Ada Analyzer

Technical Specification

The Ada Analyzer is a set of support tools that can scan large amounts of Ada code, locating items of interest and cataloging information for developers, managers, quality-assurance personnel, and integration and testing personnel. The key benefits of these tools are: The Ada Analyzer traverses any set of compiled Ada units (either Ada 83 or Ada 95), locates constructs that match specific selection criteria, and places relevant information about those constructs in a hypertable object. Hypertables contain not only textual information about each construct located, but also traversal connections to the actual Ada source from which the information was derived. Users thus can scan the summary information for interesting items and then traverse to the actual software for additional detailed analysis. Sorting options and additional filtering switches are available to organize information into the optimal format for analysis.

The Ada Analyzer does not attempt to rate software with numbers or judge construct usage as good or bad. Instead, it collects overview information so that analysts can better understand the content of their software and make decisions about possible improvements. It provides insight rather than value judgment. The resulting tables can be included in documentation, printed and distributed to developers or managers for reference, or used interactively to visit software constructs for further inspection or repair.

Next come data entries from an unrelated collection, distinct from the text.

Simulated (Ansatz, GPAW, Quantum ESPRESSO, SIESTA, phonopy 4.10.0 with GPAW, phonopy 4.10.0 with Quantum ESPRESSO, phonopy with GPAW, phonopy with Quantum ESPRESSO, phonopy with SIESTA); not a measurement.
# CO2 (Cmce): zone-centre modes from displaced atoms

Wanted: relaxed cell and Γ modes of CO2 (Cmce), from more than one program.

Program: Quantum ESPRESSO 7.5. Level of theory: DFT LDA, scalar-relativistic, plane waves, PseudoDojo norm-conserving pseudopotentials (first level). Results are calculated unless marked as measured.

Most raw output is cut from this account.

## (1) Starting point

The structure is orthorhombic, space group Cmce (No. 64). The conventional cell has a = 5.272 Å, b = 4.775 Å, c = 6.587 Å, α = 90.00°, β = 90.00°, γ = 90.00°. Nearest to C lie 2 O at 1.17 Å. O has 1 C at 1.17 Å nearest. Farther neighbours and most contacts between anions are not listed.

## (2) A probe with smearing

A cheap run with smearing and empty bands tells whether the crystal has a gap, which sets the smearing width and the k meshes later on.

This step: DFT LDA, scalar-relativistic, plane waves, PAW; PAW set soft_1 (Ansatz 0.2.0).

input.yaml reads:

The following diagram illustrates how the Ada Analyzer facilitates interactive analysis.

Interactive Analysis Diagram

Supported Analysis Objectives

The Ada Analyzer supports specific analysis objectives. For example, if the objective is to improve execution speed and reduce code size, a set of recommended analysis procedures is available with insight into how the output can be used to achieve specific improvements. The tools support the following analysis objectives: Each of these objectives will be explained in more detail with specific selection criteria later in this document.

Usage Scenarios

The Ada Analyzer can be used throughout the development lifecycle by a variety of project personnel, each having different analysis objectives.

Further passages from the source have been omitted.